Central banks are generally set up by an act of government. The parliament or congress passes a piece of central banking legislation that establishes a central bank and fully describes its goals, structure, and operating procedures. Since this is a national law that sets up an institution we generally think of the central bank as part of the government. But that does not imply that the central bank’s decisions are determined by the government. That is, it is possible to write a central bank charter that sets up an institution that is largely independent of the president, prime minister, parliament, etc. Of course, it is also possible to set up a central bank that does receive regular input and guidance from one or more members of the current government. The latter bank would not be independent.

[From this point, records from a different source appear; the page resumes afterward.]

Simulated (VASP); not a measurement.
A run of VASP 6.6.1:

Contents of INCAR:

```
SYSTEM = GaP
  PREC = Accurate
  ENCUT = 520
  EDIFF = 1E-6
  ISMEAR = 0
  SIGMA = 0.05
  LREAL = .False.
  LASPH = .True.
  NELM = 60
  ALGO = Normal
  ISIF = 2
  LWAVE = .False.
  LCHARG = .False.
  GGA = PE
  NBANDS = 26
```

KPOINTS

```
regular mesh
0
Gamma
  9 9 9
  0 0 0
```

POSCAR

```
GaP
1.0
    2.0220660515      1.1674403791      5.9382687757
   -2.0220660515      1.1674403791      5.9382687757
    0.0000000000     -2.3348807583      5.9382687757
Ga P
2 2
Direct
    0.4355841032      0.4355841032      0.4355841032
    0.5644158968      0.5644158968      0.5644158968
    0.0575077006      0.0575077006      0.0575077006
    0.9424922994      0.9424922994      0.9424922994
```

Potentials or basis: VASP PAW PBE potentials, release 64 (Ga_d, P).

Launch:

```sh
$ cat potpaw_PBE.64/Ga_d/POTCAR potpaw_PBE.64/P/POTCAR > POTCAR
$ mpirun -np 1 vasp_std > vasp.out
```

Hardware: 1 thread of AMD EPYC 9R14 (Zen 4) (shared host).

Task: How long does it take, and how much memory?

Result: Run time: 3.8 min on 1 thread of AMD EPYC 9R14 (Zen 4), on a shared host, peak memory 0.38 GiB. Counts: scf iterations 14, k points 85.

Who cares whether a central bank is independent or not? There are some people who believe that politics should not interfere with what ought to be a “scientific” decision about the right amount of money for an economy. We all know that government decisions are full of political compromises. Those who prefer that central banks be independent do not want those kinds of political compromises guiding monetary policy. The history of central banking has found that the worst cases of inflation and hyperinflation have come when monetary policy was co-opted by government policies. This essentially meant that a government that wanted to spend more than it was willing to tax from the citizens was free to print money at will. This kind of temptation and the probability it would be used to cause AD to grow too fast is what appeals to those who prefer an independent central bank.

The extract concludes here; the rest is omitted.